Bloody Brothers 2022 Season 1 review

A late-night hit-and-run, the death of an ailing old man and an act of ill-advised concealment send the lives of two temperamentally dissimilar brothers into a tailspin. The duo, the protagonists of Bloody Brothers, struggle to keep their wits about them as they try to hide their deed from the accident victim’s sneaky neighbours and relatives, none of whom, as it turns out, is above board.

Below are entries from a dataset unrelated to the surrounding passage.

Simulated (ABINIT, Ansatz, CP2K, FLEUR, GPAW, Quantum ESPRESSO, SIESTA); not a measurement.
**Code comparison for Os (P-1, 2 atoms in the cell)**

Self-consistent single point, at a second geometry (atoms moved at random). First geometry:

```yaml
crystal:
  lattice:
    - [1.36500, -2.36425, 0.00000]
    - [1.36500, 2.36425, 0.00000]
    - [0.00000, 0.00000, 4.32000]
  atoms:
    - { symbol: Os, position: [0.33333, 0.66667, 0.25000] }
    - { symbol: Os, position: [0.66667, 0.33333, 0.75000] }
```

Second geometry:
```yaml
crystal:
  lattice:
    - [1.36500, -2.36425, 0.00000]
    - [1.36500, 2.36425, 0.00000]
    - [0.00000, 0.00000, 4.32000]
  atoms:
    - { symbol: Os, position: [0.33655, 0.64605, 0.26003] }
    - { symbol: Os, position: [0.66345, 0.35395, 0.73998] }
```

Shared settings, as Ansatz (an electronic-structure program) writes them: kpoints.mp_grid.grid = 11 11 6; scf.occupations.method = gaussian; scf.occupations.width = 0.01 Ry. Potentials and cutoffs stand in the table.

A six-part Zee5 series directed by Shaad Ali, Bloody Brothers is a thriller that shuns the usual trappings of the genre. No blowouts, no gunfights, no chases, no heavy-handed confrontations – it thrives on sustained restraint. Its pace isn’t manic. Director of photography Vikash Nowlakha frames the slow crackle in an unflashy manner that does not take the focus away from the people on the screen while creating the requisite visual ambience. The images breathe and create room for continual intrigue.

Violence is conspicuous by its absence in Bloody Brothers. That apart, the series uses expletives only sparingly. One character, in what is clearly a tangential broadside at the usual abundance of swear words in thriller shows, utters the world’s most popular four-letter word by verbalising the first alphabet and completing it with three ‘beeps’, even adding ‘ing’ at the end in one instance.

Visceral thrills aren’t what Bloody Brothers is chasing. An adaptation of a Scottish television series, it is a gently simmering drama about relationships, survival instincts and morality (actually, the lack of it) rather than a tensile tale of pulsating action and violent, unsettling set pieces involving men at loggerheads.

The narrative – the two brothers are on edge all through not only with people around them but also with each other even as the elder one feigns nonchalance – is darkly humorous and, therefore, all the more effective.